If you work in the realm of content, sales, or even consulting, you have probably encountered the “unpaid” assignment request during an interview. This concept has quickly become the norm, with companies requesting real-life proof of a candidate’s skills. But, how much is too much, and how can you protect your intellectual property and sanity in the process?
For the most part, interview assignments are worthwhile and given with good intention. But, there have been incidents that were not so well-meaning. Tales range from employers who ghost their candidates after submitting week-long projects and even employers stealing creative content after rejecting the candidate.
Here are a few items to help bring peace of mind when beginning an interview assignment:
- Legitimacy: Does this request seem like a reasonable task? Consider if the assignment reflects the job you are seeking. If you are unsure, pull in an expert; ask a friend or peer within the profession their opinion on the request.
- Effort – Will this be something you can handle? Most of us can pull something together in a given time frame, but the effort we put in will vary. Determine if the task will require outside help or is it something you can handle with the experience and know-how you currently have. If it requires you to phone a friend or mentor to complete, you may want to reconsider.

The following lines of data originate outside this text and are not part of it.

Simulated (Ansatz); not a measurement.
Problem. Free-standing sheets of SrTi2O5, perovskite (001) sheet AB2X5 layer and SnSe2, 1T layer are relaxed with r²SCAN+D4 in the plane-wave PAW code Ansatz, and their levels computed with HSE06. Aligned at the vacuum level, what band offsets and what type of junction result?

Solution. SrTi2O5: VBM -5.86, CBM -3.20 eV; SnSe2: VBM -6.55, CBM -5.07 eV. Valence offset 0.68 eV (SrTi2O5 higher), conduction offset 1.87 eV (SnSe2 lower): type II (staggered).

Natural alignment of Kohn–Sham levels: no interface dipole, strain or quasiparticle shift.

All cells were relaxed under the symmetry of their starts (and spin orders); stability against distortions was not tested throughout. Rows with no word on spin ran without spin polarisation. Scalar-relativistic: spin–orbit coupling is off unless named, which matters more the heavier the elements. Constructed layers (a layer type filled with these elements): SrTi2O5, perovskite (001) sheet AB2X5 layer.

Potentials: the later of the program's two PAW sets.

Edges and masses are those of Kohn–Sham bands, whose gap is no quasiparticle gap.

- Protect– Nothing is worse than being taken advantage of. To protect your work, asking upfront how the company plans to use the assignment will build that hedge of protection.
- Remember– Employers are using the interview assignment to eliminate those who may have exaggerated their abilities during the initial resume submission. It is a chance for you to highlight your talents and set yourself ahead of the competition.
The bottom line is if the position is worth it, then the assignment is worth it too. It’s on you as the job seeker to weigh the role and the request and your willingness to accept the challenge.